Finding a Dog Trainer

Sometimes it can be difficult to find a good dog trainer that is knowledgeable, fits our personality, fits our dog’s personality, understands dogs, and is a good teacher.

I had a difficult time finding a good dog trainer for my Shiba Inu.

He is not an easy dog to handle, and most trainers that I visited initially were not very familiar with the Shiba Inu breed.

Finding a dog trainer

  1. Get a list of all the dog trainers in our area. If we live in the United States, we can use quickly generate this list using the Association of Pet Dog Trainers search tool.
  2. Decide which dog training style most suits us and our dog.

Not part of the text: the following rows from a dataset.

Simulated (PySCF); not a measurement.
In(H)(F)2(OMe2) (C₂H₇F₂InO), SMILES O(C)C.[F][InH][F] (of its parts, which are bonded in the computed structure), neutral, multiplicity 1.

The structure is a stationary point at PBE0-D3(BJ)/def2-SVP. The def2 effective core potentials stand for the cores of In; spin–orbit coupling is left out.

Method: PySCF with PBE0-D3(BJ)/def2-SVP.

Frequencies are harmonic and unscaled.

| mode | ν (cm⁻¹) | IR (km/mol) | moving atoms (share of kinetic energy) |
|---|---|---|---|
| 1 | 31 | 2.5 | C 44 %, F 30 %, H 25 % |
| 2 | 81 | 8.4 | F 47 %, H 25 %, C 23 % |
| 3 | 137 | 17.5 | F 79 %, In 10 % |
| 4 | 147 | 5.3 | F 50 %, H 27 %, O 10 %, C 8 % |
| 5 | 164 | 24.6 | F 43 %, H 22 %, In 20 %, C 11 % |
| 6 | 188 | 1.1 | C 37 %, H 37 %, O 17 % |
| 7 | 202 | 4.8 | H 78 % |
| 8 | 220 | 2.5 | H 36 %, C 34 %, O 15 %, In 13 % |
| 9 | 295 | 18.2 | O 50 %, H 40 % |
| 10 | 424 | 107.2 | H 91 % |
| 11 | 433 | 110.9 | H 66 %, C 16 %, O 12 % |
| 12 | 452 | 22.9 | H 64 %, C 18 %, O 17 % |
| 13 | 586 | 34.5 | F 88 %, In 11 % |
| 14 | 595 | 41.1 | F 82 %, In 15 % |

    There are generally three groups of dog trainers

    • Those that mostly use reward techniques,
    • Those that mostly use aversive techniques, and
    • Those that use a combination of the two.

    Here are the pros and cons of the different dog training styles.

  3. Visit the websites of all the dog trainers on our list, and filter out the ones that do not use the dog training techniques that we think are appropriate.
  4. Call up all the trainers that are still on our list and quiz them about the dog training techniques that they use. Tell them some of the problems we are facing with our dog and evaluate the answers that they give us.
  5. Pick the top three trainers based on our phone conversation, and set up a dog evaluation session with them.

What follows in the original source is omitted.